16.2.1 Syntax Objects

The input and output of a macro transformer (i.e., source and replacement forms) are represented as syntax objects. A syntax object contains symbols, lists, and constant values (such as numbers) that essentially correspond to the quoted form of the expression. For example, a representation of the expression (+ 1 2) contains the symbol '+ and the numbers 1 and 2, all in a list. In addition to this quoted content, a syntax object associates source-location and lexical-binding information with each part of the form. The source-location information is used when reporting syntax errors (for example), and the lexical-binding information allows the macro system to maintain lexical scope. To accommodate this extra information, the represention of the expression (+ 1 2) is not merely '(+ 1 2), but a packaging of '(+ 1 2) into a syntax object.

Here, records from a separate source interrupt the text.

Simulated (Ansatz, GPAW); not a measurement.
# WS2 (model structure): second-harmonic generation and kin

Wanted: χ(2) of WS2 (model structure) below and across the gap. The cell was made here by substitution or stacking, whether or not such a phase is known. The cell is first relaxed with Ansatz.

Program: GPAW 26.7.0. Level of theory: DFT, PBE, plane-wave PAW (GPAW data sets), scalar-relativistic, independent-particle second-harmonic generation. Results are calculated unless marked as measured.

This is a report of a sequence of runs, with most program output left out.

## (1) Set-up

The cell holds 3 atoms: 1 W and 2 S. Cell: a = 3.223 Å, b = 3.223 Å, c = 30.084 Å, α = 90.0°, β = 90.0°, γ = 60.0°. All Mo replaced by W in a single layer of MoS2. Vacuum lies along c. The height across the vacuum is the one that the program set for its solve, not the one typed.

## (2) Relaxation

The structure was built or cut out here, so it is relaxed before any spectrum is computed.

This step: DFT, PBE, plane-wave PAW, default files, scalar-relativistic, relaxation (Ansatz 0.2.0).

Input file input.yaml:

To create a literal syntax object, use the syntax form:

> (syntax (+ 1 2))

#<syntax:1:0 (+ 1 2)>

In the same way that ' abbreviates quote, #' abbreviates syntax:

> #'(+ 1 2)

#<syntax:1:0 (+ 1 2)>

A syntax object that contains just a symbol is an identifier syntax object. Racket provides some additional operations specific to identifier syntax objects, including the identifier? operation to detect identifiers. Most notably, free-identifier=? determines whether two identifiers refer to the same binding:

> (identifier? #'car)

#t

> (identifier? #'(+ 1 2))

#f

> (free-identifier=? #'car #'cdr)

#f

> (free-identifier=? #'car #'car)

#t

> (require (only-in racket/base [car also-car]))
> (free-identifier=? #'car #'also-car)

#t

To see the lists, symbols, numbers, etc. within a syntax object, use syntax->datum:

> (syntax->datum #'(+ 1 2))

'(+ 1 2)

The syntax-e function is similar to syntax->datum, but it unwraps a single layer of source-location and lexical-context information, leaving sub-forms that have their own information wrapped as syntax objects:

> (syntax-e #'(+ 1 2))

'(#<syntax:1:0 +> #<syntax:1:0 1> #<syntax:1:0 2>)

The syntax-e function always leaves syntax-object wrappers around sub-forms that are represented via symbols, numbers, and other literal values. The only time it unwraps extra sub-forms is when unwrapping a pair, in which case the cdr of the pair may be recursively unwrapped, depending on how the syntax object was constructed.

The opposite of syntax->datum is, of course, datum->syntax. In addition to a datum like '(+ 1 2), datum->syntax needs an existing syntax object to donate its lexical context, and optionally another syntax object to donate its source location:

> (datum->syntax #'lex
                 '(+ 1 2)
                 #'srcloc)

#<syntax:1:0 (+ 1 2)>

In the above example, the lexical context of #'lex is used for the new syntax object, while the source location of #'srcloc is used.

When the second (i.e., the “datum”) argument to datum->syntax includes syntax objects, those syntax objects are preserved intact in the result. That is, deconstructing the result with syntax-e eventually produces the syntax objects that were given to datum->syntax.